Tokugawa Era Japan

The Tokugawa shogunate came to power in Japan in 1603 and brought more than two and a half centuries of uninterrupted peace to the island nation. The era was characterized by economic growth, strict social order, isolationist foreign policies, a stable population, "no more wars", and popular enjoyment of arts and culture. This era is also referred to as the Edo Period, after Edo, the former name of Tokyo. 


The Tokugawa regime, named for the Tokugawa family, was characterized by centralized feudalism. Appointed by the emperor, the first Tokugawa shogun, Tokugawa Ieyasu, had direct control of one-fourth of Japan in strategically located parcels-lands he had acquired by skillfully surviving a turbulent era of civil warfare.
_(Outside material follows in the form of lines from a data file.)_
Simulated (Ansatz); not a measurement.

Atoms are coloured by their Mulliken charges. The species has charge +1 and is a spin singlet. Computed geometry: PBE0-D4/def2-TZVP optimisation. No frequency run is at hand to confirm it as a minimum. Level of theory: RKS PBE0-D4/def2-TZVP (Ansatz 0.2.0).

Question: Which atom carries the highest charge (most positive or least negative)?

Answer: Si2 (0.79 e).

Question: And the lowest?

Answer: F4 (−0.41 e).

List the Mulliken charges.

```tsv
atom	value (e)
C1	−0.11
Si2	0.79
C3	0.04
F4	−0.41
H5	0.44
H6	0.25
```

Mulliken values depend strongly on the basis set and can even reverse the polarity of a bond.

The remaining land was parceled out by the shogun to the daimyos, similar to feudal barons, who pledged their allegiance to the shogun in exchange for the right to rule in their own domains.

All the rice grown by farmers working on land ruled by the daimyos was considered a national crop and distributed by the shogun. At the time, a typical year's crop of 25 million kokuóa koku was approximately five bushels and would feed one person for one year. The shogun took 5 million koku for himself and distributed another 5 million to his 270 or so daimyo, leaving the farmers with about half of their crops. However, in a poor crop year, the shogun did not reduce his demands for himself or his daimyos, which resulted in great hardships for the farmers, who had little to no recourse.

Political Stability

The shogun ensured the loyalty of the daimyos by instituting a policy called the sankin kotai system. The daimyos were required to spend every other year in Edo, the shogun's capital city and present-day Tokyo. Maintaining two residences and traveling between them with such frequency, as well as being long-distance managers every other year, placed a huge financial burden on the daimyos and moderated their power at home. When they did travel home, they were required to leave family members, often their wives and eldest sons, in Edo as hostages to ensure their return and peaceful behavior.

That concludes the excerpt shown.